Run time error binary exponentiation

[roknroll3r]

Hi all
I am new to programming and I believe I have there is a run time error in this custom function (left to right binary exponentiation). Can you please help me to understand the code so I can see the solution. I believe it has to do with the memory not too sure as i am only a beginner. Any help is welcomed. Thanks

Code:

double mypow(double base, int exponent)
{
int k;                    /* A counter that initially gets set to the bitlength of exponent (and counts down afterwards) */

int kpow;                /* A variable that will always equal 2 to the power k */

double result;                /* Will hold intermediate and final result of the exponentiation */

int n;                  /* Will hold the part of the exponent that still needs to be processed */

/* If the exponent is negative, make a recursive call (once) */
    if (exponent<0);
    {
        return 1/mypow(base, -exponent);
    }

/* Determine the bitlength of the exponent, i.e. the smallest k s.t. exponent < 2^k */
    k = 0;
    kpow = 1;
    while (kpow<exponent)
    {
        kpow *= 2;
        k++;
    }

/* Assume that the exponent equals 2^l a_l + ... + 2 a_1 + a_0

     * Then left-to-right exponentiation will process the bits from a_l down to a_0

     * Algorithmic invariant: result^(2^k) * base^n = base^{exponent} and 0<=n<2^k

     */

/* Initialize the result and remainder of exponent */
    result = base;
    n = exponent;

/* Process the exponent from left to right */
    while ( k>0 )
    {
        kpow /= 2;
        k--;

/* square */
        result *= result;

/* check if bit a_k is set or not */
        if ( n>=kpow )
        {
/* bit to process is set */
            printf("1");

/* multiply in the base */
            result *= base;

/* update the exponent to reflect bit has been processed */
            n -= kpow;
        } else {
/* bit to process is not set */
            printf("0");
/* no further work needed */
        }
    }

    return result;
}

[Matticus]

If you're asking for help to understand the code, then I'm guessing you didn't write it yourself.

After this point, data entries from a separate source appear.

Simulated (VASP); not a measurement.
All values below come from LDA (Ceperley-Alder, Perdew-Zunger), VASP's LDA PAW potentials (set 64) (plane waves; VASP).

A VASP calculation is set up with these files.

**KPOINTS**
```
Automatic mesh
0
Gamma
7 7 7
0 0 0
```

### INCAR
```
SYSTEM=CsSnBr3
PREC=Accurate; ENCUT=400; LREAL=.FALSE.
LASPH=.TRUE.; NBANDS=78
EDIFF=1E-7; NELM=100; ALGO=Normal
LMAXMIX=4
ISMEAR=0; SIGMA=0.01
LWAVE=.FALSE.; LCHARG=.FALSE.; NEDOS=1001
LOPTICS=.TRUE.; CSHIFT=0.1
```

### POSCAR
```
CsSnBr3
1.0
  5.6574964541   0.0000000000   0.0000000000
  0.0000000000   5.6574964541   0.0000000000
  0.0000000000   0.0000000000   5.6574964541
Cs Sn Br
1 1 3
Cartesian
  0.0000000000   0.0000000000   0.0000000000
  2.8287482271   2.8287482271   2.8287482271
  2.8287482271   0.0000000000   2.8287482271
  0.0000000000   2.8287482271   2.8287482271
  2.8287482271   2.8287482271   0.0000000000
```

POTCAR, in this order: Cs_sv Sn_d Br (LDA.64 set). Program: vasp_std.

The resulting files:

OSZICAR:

Normally, the best way for a beginner to understand functions like this is to go through the code, step by step, and see what it is doing, using a pencil and paper to keep track of values as you're doing so.

However, this function appears to be garbage. There is one clear issue right from the start:

Code:

if (exponent<0);
{
    return 1/mypow(base, -exponent);
}

See the semi-colon after the "if()"? That doesn't belong there. To the compiler, the code looks like this:

Code:

if (exponent<0)
    ;

{
    return 1/mypow(base, -exponent);
}

A semi-colon by itself is a "null statement" - that is, a statement that does nothing (like a NOP in assembly). So the following "return" will always be executed. This return includes a recursive call ... but there does not appear to be a proper exit condition for the recursion.

Based on this bit alone, I'm not willing to dig any deeper into this code. Do yourself a favor and forget about this function.

[vart]

1. You should pass your code as text

Code:

#include <stdio.h>

double mypow(double base, int exponent)
{
    int k;                    /* A counter that initially gets set to the bitlength of exponent (and counts down afterwards) */

    int kpow;                /* A variable that will always equal 2 to the power k */

    double result;                /* Will hold intermediate and final result of the exponentiation */

    int n;                  /* Will hold the part of the exponent that still needs to be processed */

    /* If the exponent is negative, make a recursive call (once) */
    if (exponent<0);
    {
        return 1/mypow(base, -exponent);
    }

    /* Determine the bitlength of the exponent, i.e. the smallest k s.t. exponent < 2^k */
    k = 0;
    kpow = 1;
    while (kpow<exponent)
    {
        kpow *= 2;
        k++;
    }

    /* Assume that the exponent equals 2^l a_l + ... + 2 a_1 + a_0

    * Then left-to-right exponentiation will process the bits from a_l down to a_0

    * Algorithmic invariant: result^(2^k) * base^n = base^{exponent} and 0<=n<2^k

    */

    /* Initialize the result and remainder of exponent */
    result = base;
    n = exponent;

    /* Process the exponent from left to right */
    while ( k>0 )
    {
        kpow /= 2;
        k--;

        /* square */
        result *= result;

        /* check if bit a_k is set or not */
        if ( n>=kpow )
        {
            /* bit to process is set */
            printf("1");

            /* multiply in the base */
            result *= base;

            /* update the exponent to reflect bit has been processed */
            n -= kpow;
        } else {
            /* bit to process is not set */
            printf("0");
            /* no further work needed */
        }
    }

    return result;
}

And do not run your program till you fix all warnings. Especially this nasty one

Code:

test.c(68): warning C4717: 'mypow' : recursive on all control paths, function will cause runtime stack overflow

[grumpy]

And do not run your program till you fix all warnings. Especially this nasty one

Code:

test.c(68): warning C4717: 'mypow' : recursive on all control paths, function will cause runtime stack overflow

That warning is spurious for this code. The function is only recursive if exponent is negative, and only one level deep.

To respond - somewhat - to the OP

1) This code will not cause a runtime error unless an overflow or underflow occurs. If you are correct in your belief that you have a runtime error in this function, you need to check the arguments your code is passing.

2) All the code is doing is using the logic that any exponent is the sum of a number of powers of two.

[Matticus]

The function is only recursive if exponent is negative

As I noted in post #2, there is a logic error which will always result in that recursive call.

[grumpy]

As I noted in post #2, there is a logic error which will always result in that recursive call.

Yeah, okay. Semi-colon.